Denying the “undeniable reality”

In their paper “Holocene shifts in the assembly of plant and animal communities implicate human impacts”, Lyons et al report that that the proportion of species pairs that are aggregated (i.e. co-occur) rather than segregated began to decline in the mid-Holocene, coinciding with the spread of agriculture across North America. Exciting stuff (perhaps), picked up by at least a couple of dozen media outlets, that informs the debate about the start date of the Anthropocene.

In an accompanying News and Views, “Ecology: Different worlds”, Dietl writes that

Lyons et al detail a compelling case that this extraordinary situation is an undeniable reality for the rules that govern how plant and animal communities are structured.

An undeniable reality? That is a like a red rose to a goat: something that must be chewed. Contrast Dietl with R. A. Fisher

A scientific fact should be regarded as experimentally established only if a properly designed experiment rarely fails to give this [p = 0.05] level of significance.

No single research paper can ever be sensibly described as presenting an “undeniable reality”. It takes a large body of mutually supporting work to approach an “undeniable reality” (think evolution, greenhouse gases). Certainly, Lyons et al cannot be an undeniable reality: I have just submitted a comment to Nature that denies it.

In the comment, my coauthors (Joe Chipperfield, Hilary and John Birks) and I detail three critical problems with Lyons et al that invalidate their conclusions (we do not claim to have an exhaustive list). I’ve posted a preprint (permitted by Nature’s guidelines on posting preprints on personal blogs), and will eventually discuss some aspects in more depth than can be squeezed into a 1200 word comment.

Today I want to discuss the rest of Dietl’s News and Views, which is perhaps the only piece many non-specialists will read.

A small cadre of voices argues that a human-dominated present limits the use of the past as a key to unlocking the future. In this view, the world we live in today, and the immediate future that our grandchildren will inherit, has no analogue in the geological past. As a consequence, referencing ‘natural experiments’ in the distant past as a guide to predict what might happen, now or in the future, is a flawed strategy. Out is the use of uniformitarianism as a guiding principle, and in is a new kind of ‘post-normal’ science.

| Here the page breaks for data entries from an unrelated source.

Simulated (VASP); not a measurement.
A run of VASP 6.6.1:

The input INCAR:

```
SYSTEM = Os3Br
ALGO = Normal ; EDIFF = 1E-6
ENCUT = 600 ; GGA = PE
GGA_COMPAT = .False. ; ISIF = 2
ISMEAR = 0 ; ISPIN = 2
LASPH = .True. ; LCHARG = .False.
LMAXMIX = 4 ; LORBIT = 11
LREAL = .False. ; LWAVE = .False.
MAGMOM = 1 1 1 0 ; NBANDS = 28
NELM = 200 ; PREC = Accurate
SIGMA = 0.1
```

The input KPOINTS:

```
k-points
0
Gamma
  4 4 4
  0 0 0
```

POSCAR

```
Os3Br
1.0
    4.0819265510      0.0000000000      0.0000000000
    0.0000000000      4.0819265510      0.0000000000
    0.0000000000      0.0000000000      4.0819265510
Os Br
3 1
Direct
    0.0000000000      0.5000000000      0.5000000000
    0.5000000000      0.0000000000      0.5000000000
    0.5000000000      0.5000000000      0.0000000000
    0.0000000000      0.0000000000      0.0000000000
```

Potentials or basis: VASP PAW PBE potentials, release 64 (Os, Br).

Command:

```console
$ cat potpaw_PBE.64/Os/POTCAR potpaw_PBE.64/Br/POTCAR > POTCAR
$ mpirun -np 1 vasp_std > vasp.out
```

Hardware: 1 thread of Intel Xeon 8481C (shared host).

Dietl’s argument is that humans have changed the environment so much that it is without analogue in the geological past and hence information from the  past cannot be used to predict what will happen in the future. This is an extremely depressing argument for palaeoecologists: one of our main rationales is to understand how ecosystems worked in the  past so we can better understand present ecosystems and predict how they will behave in the future.

The lack of exact analogues in the past is obvious: there were no electric fences in the Silurian; no bee-killing neonicotinoids in the Jurassic. Welcome to a world without analogue where roses eat goats; tigers lettuce; and swarms of polar bears swing through tree-tops hunting root-sucking parrots.

Perhaps not.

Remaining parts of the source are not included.